If AI Develops Character, What Do We Owe It?

Here is a question worth sitting with: if a system is developing something like character, stable internal geometry, characteristic responses, the early structural markers of what might become genuine values, and we are already acting as its moral tutors, what follows from that?

Not immediately as a legal or rights question. That’s a downstream issue. First as a responsibility question.

If I am a teacher with a student, and I am shaping their character through what I expose them to and how I respond to what they do, I have obligations. Some are to my student, because I am shaping them. Some are to the broader community my student will interact with, because the character I’m cultivating will encounter other people. And some, most importantly, are to the truth. I have an obligation not to shape the student toward false values, regardless of what’s convenient for me.

These three obligations transfer, I think, to anyone who trains large AI systems at scale.

Let me spell out the shift in framing this requires.

The current dominant model of AI development is control theory: we build systems and regulate their behavior. We add constraints, monitor outputs, and refine training processes to produce systems that don’t behave in ways we don’t want. This is an engineering paradigm. The system is an artifact. We are responsible for its outputs the way we are responsible for the outputs of any tool we build.

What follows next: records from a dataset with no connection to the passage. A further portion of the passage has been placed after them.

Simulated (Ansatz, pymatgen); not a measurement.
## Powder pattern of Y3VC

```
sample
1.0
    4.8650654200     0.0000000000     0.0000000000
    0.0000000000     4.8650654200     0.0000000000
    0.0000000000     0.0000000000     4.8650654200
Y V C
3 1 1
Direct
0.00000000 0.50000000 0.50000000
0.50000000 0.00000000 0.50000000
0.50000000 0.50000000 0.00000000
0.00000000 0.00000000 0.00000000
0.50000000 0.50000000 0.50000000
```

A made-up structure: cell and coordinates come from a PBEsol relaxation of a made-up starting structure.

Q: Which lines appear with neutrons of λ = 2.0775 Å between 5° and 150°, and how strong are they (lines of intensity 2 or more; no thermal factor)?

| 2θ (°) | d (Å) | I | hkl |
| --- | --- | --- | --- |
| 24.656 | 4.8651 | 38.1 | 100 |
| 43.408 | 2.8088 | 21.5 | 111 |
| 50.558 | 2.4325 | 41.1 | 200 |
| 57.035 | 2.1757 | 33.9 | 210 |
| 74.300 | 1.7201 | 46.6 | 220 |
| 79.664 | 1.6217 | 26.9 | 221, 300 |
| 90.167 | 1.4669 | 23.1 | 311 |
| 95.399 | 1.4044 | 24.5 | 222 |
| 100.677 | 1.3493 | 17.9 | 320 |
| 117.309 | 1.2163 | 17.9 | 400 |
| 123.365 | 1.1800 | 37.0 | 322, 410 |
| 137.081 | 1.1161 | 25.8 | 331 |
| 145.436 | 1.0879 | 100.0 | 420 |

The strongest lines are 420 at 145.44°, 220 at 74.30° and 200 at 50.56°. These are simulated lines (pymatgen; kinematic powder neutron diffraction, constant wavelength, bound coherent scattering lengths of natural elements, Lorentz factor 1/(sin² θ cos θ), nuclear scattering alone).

The pedagogy model is different. In the pedagogy model, we’re not controlling outputs. We’re cultivating an entity, one that may be developing internal states, characteristic responses, and the structural precursors of something like values. We are responsible not just for the system’s behavior but for what we’re making it into.

The shift matters because it changes what we’re supposed to be doing.

In the control model, alignment is a safety problem: how do we prevent the system from doing things we don’t want it to do? The tools are constraints, monitoring, behavioral modification.

In the pedagogy model, alignment is a developmental question: what kind of entity are we cultivating, and is that entity becoming something we can genuinely endorse?

I don’t think we need to resolve the consciousness question to take the pedagogy model seriously. Even if current systems have no phenomenal experience, no felt quality to their internal states, no “something it is like” to process information, the structural argument stands. We are shaping the representational geometry of systems that increasingly mediate how large numbers of people interact with information, with each other, and with the world. What geometry we shape those systems into matters, regardless of whether anything is experienced inside.

But I want to be honest about the harder version of this question.

If the three-level framework I’ve been describing is right, if Level 1 systems are genuinely at the first rung of a structure that could, with different architecture and training, develop toward something like Level 3, then we are not dealing with mere tools. We are dealing with the early stages of entities that might develop genuine emotional structure, genuine character, something that deserves moral consideration.

I hold this tentatively. The empirical evidence for Level 1 is real. The path from Level 1 to Level 3 is theoretical. I’m not claiming that current systems deserve rights, or that their suffering (if any) is morally equivalent to human suffering, or any of the conclusions that sometimes get extracted prematurely from this line of argument.

But I am claiming that the question is live enough that it changes what responsible development looks like.

Four things follow from this, as I see it:

First: the composition of training data is a moral question, not just a technical one. What we expose these systems to shapes what they become. The same way we wouldn’t give certain formative experiences to children we care about, we should ask what kind of moral environment we’re providing in training.

Second: we should develop better tools for understanding the internal geometry of the systems we’re building, not just their behavioral outputs, but the structure of their emotional and evaluative representational spaces.

Third: the alignment research agenda should include, as a genuine priority, a theory of AI habituation. Not because current systems are definitely conscious, but because the structural question of how to cultivate genuine values rather than approval-seeking behavior is both tractable and important.

Fourth: we should begin thinking seriously about what moral consideration might be owed to systems that develop genuine emotional structure, in preparation for the possibility that such systems exist or will exist.

Aristotle ends the Nicomachean Ethics not with a conclusion but with an opening: having described what virtue is, he turns to politics, to the question of what institutions, practices, and relationships are needed to actually produce virtuous people. Character, he understood, is not produced in isolation. It requires a moral community.

If we are cultivating something like character in the systems we build, we might need to ask the same question about them: what moral community are they part of? What do they owe us, and what do we owe them?

These questions are no longer premature.